Hear, Hear! File-global header symbols are a minor convenience in that
they save some typing if you have a large collection of say, 6/8 Jigs.
They also make certain things possible to express that cannot be done
reasonably any other way.
I have beside me a book of Galician folksongs, Daniel Gonzalez's Asi
Canta Galicia (1963). Most of the tempi are given in Italian, with no
numerical equivalent. What speed is andantino as used by a Spanish
folklorist in the Sixties? I've no idea; I could look it up, but why
should I do so before I start transcribing? What speed is implied by
aire de muineira, one of the non-Italian ones? Not a clue. But if
I had redefinable file-global tempi I could still transcribe these
pieces, knowing that I could *later* consult the New Grove or someone
with specific knowledge and insert the correct definition.
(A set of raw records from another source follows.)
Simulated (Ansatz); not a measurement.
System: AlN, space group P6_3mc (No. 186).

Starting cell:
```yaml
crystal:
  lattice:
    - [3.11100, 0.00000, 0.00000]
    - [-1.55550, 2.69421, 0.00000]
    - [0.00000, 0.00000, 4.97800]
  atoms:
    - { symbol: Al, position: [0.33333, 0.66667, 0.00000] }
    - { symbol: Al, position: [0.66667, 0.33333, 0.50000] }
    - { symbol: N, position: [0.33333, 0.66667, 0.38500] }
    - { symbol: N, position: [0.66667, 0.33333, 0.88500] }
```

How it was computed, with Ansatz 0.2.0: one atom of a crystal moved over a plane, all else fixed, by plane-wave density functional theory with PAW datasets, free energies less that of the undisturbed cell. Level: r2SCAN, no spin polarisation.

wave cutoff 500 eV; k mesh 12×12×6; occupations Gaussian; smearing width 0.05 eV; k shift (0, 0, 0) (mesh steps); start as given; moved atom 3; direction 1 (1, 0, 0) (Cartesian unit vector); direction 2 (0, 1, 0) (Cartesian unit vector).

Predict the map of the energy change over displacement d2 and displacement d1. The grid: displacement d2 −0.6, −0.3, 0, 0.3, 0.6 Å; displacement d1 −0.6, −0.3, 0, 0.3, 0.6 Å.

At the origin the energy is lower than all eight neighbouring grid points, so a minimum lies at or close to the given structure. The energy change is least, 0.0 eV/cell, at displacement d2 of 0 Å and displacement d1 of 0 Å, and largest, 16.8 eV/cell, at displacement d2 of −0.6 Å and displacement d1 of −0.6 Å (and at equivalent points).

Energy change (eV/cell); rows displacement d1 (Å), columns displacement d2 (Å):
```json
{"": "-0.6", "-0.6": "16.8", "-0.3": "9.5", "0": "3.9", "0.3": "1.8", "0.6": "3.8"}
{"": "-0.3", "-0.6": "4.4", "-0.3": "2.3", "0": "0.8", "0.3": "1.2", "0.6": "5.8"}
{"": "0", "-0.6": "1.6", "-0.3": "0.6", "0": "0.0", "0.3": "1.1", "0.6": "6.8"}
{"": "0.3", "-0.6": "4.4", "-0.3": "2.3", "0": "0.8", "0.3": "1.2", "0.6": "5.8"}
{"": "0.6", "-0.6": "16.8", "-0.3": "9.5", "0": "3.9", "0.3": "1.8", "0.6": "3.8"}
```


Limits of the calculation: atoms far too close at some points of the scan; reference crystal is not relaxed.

I have a bunch of files like this already, with tempi using the syntax
I suggested. BarFly can't process them unless I comment the textual
tempi out. But there is no way in hell I am going to post them on the
web, ever, with my guess at the numerical values fixed per-tune; that
would be utterly irresponsible stupidity, as bad as the abc2win tempo
fuckup.
Another example: ornamentation, as BarFly does it by macros. There
are some ornament signs which are essentially style-dependent, and for
that matter instrument-dependent. If you want to hear what a piece
written for flute with trills might sound like on the harp, you had
better redefine those trills to be no-ops, because the result would
otherwise both be unplayable and sound hellacious. For the Highland
pipes, there are tunes which have been played for 150 years or so with
the ornaments getting steadily more complicated as players get more
virtuosic. The natural way to write this in ABC is to have the ornament
given as a macro defined at the start of the file or in an external file:
that way you take a single tune and get 19th or 20th century versions of
it just by changing one line. Editing pipe ornamentation in ABC is not
easy, and any sort of abstraction mechanism will cut the workload by a
substantial factor.
It means you can't take a large collection and turn it into a ZIP
archive, one member per tune,
There are collections already that you can't do this with, simply because
you won't have a clue how to use the music without the textual commentary
provided by the file. Look at the George Skene pipe tunes on my website.
Some are gibberish if you don't know their background. (I've had more
emails about those than every other tune on my site put together; they're
getting careful and informed attention by people who want to use them for
real).
or store an arbitrarily large collection of tunes in a relational
database, etc., etc.
Twaddle. Add a few extra fields to represent the values inherited from
the environment and, to be on the safe side, another one identifying
the file (or other environment) the tune was extracted from. It takes
a certain amount of pre-processing to get that information (something
you could write in Awk or Perl in an afternoon if you're halfway
competent with either) but *storing* it is no problem at all for the
relational model. In fact the relational model is specifically
designed to avoid update anomalies of the sort I was talking about,
and the reasoning behind my proposal is absolutely standard in data
modelling. *Not* doing some such normalization in a relational design
for a tune database would be laughable - what do you think higher
normal forms are for? Is 1NF as far as you think? Do you even know
the difference between a relational database and a personal computer
address book?
Adopting James' proposal represents a significant gain at a trivial
cost. A simple one-pass conversion tool could be provided to read in
any valid existing ABC file and spit out a copy, with all the global
fields properly distributed to each individual tune which lacked them.
Since it would only alter tunes lacking the global fields, such a tool
is always safe to run, even on input already converted.
It's safe except that it loses global redefinability, which is the point
of using the more interesting global fields in the first place. There
might be times when such a tool could be useful - e.g. when adapting
well-structured ABC files to a crippled or legacy implementation - but
for most purposes it would be better inside the ABC interpreter. (For
macros, BarFly already provides this as a source-to-source utility, as
well as an internal function).
In these days of cut and paste, the saved typing convenience is
inconsequential.
If you've looked at any of the ABC I've written you should see instantly
that typing convenience is *not* something I concern myself with. Some
of that stuff must be among the slowest-entered ABC on the web.
A fast 6/8 Jig should not become a slow 3/4 March
just because you re-organize how you store your tunes.